I cut tons of urethane & aluminum. But I have a question. We are looking at a very large production job machining cast iron wheel blanks. I have cut it maybe once or twice here. We are looking at thousands of castings for wheels and some have thru bores for sleeve bearings and some have stepped I.D. for sealed bearings. I think we will need to hold +/-.0005 on the bores. Diameters will range from about 4 inches by 2 inches wide to 14 inch diameter 6 inches wide. The bearing bores are around 1.5 diameter we will be machining. How is this stuff on tool life? Is coolant needed? We need to paint them after and no coolant will help with the painting.
Cast iron parts are a good opportunity because a lot of shops don't want to touch it. That's how you make money - doing the stuff that nobody else wants to do, as long as you quote appropriately.

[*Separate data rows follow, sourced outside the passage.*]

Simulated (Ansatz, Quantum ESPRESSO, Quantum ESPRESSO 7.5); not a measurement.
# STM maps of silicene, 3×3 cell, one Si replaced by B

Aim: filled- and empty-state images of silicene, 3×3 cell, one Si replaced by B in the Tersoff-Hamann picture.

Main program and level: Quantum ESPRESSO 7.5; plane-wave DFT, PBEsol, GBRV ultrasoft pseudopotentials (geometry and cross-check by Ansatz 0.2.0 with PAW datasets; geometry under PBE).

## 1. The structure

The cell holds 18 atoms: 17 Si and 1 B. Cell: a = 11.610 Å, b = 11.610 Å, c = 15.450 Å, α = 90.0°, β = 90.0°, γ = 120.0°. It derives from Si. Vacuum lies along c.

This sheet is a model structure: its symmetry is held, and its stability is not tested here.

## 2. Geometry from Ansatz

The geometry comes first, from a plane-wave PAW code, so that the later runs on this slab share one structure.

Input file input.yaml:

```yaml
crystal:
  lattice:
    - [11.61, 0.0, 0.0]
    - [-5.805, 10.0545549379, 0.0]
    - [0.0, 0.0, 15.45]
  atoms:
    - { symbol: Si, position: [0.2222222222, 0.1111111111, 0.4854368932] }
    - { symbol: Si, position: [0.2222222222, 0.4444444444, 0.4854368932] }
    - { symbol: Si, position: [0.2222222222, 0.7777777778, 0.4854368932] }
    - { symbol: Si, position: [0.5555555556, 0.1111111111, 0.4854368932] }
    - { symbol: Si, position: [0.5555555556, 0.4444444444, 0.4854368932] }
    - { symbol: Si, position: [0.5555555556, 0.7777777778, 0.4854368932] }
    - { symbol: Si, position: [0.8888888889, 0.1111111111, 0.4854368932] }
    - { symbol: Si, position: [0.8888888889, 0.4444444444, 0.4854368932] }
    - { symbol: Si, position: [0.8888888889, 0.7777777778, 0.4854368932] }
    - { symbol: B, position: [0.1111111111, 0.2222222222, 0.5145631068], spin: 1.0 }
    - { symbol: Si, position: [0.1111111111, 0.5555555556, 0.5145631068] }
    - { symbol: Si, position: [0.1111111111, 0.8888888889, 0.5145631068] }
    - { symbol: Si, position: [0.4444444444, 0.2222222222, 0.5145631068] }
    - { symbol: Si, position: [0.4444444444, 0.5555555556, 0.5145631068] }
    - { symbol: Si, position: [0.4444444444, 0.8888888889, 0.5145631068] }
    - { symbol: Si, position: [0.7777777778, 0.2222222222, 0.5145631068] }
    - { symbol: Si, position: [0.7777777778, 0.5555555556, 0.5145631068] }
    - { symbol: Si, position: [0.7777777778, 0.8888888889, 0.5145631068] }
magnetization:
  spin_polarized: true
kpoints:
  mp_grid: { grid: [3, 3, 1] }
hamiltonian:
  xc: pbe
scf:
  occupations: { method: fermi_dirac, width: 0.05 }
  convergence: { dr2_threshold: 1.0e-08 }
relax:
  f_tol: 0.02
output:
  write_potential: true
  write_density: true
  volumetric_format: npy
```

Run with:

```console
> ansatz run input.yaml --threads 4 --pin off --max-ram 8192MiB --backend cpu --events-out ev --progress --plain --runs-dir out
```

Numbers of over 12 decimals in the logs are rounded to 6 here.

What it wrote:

You mentioned cutting a lot of aluminum and plastics. How much steel have you machined in the past? It's close enough to 1018 or annealed 4140 that you can use steel cutting parameters as a starting point. Cut dry and use steel-specific cutting tools for facing, profiling, etc. Stay away from iron-specific inserts in the beginning, because IME they're designed for high production environments and are more brittle than steel cutting inserts. We machine cast iron daily and no longer use any iron-specific tooling.
Once your machines are making good parts, your attention will be directed toward dealing with the dust. Cast iron dust is no joke, as it will make your machine dirty in a heartbeat. While bulk material removal is done dry, we use coolant for all drilling, tapping, threadmilling, brush finishing, and washdown. No part comes out of our machines dry. The benefit of this is that parts are free of dust. The drawback is that all that dust ends up in the coolant. Most of our machines (DMG MORI) have drum-filter chip conveyors, which handles the dust very efficiently. The one machine we have that doesn't have a drum filter has flooding problems if we don't clean out the mesh filters every 1-2 months. This requires lifting up the entire conveyor with a chain hoist in order to get to the filters, which is as much of a PITA as it sounds.
Some dust gets through the filters and ends up at the bottom of the tank. Every few months, we drain each tank, scoop out the sediment, and then pump the coolant back in. Not a fun task, as it's very dirty and requires wearing a painter's suit, but at least we don't go home with the "coal miner" / "black boogers" problem.